By Hilary Mare
NAMIBIA is the country with the highest remittance costs in the sub-Saharan region, a report by the World Bank has revealed.
A remittance is the funds an expatriate sends to their country of origin via wire, mail or online transfer. These peer to peer transfers of funds across borders are economically significant for many countries that receive them.
A World Bank report, dealing with migration and remittances, further reveals that the region has the highest remittance costs in the world, and in the first quarter of 2017, some of the most expensive corridors were intraregional, with 27 percent of the principle amount being charged to send money between Namibia and Angola.
Transfers between South Africa to Botswana were charged at 21 percent of the principle amount, while money sent by expats between Nigeria and Mali attracted a 20 percent charge.
“These numbers show that a lot of effort will be required to bring transaction costs below 3 percent, with no corridor above 5 percent, as envisaged in the Sustainable Development Goals (SDGs),” the report laments.
Average remittance costs in sub-Saharan Africa increased from 9.7 percent in 2016 Q1 to 9.8 percent in 2017 Q1, while recorded remittance flows to the region have declined by an estimated 6.1 percent, and reached US$33 billion in 2016.
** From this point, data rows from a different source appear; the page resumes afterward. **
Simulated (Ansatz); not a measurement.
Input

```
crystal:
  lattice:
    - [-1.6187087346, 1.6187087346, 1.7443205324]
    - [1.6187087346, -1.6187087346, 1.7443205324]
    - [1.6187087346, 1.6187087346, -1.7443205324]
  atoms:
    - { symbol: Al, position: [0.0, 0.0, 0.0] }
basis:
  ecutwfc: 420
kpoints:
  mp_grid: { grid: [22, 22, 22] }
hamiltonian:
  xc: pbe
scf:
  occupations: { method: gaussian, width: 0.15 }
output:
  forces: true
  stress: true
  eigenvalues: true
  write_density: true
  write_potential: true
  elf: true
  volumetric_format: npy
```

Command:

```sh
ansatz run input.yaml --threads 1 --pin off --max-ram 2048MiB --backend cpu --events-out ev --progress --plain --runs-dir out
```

“The reasons for the decline were slow economic growth in remittance-sending countries, a decline in commodity prices, especially oil prices, impacting countries receiving remittances from regional commodity exporters, and a diversion of remittances to informal channels, due to exchange rate regimes,” the report further states.
The value of personal remittances received in Namibia was US$10 192 860 in 2014. Over the past 26 years, the World Bank also reports that remittances have reached a high of US$17 561 580 in 2005 and a low of US$7 959 586 in 2002.
The global average cost of sending remittances has remained nearly flat, at 7.45 percent in 2017 Q1, significantly higher than the SDG target of 3 percent, according to the World Bank.
A major barrier to reducing remittance costs was reported to be de-risking, which is when international correspondent banks close the bank accounts of money transfer operators, to avoid the risks of money laundering and financial crime.
De-risking has not only increased regulatory burdens, but has also acted as an entry barrier for smaller and newer remittance service providers, with smart technologies.
“Remittance flows to developing countries are estimated to have declined by 2.4 percent, to US$429 billion in 2016, after a decline of 1 percent in 2015. This is the first time in recent history that remittance flows have declined for two successive years,” the World Bank report said.
The report presents an update on migration and remittance flows, as well as salient policy developments in the area of international migration and development.
Personal remittances comprise personal transfers and compensation of employees. Personal transfers consist of all current transfers in cash or in kind, made or received by resident households to or from non-resident households.
Personal transfers thus include all current transfers between resident and non-resident individuals. Compensation of employees refers to the income of border, seasonal and other short-term workers, who are employed in an economy, where they are not resident and of residents employed by non-resident entities.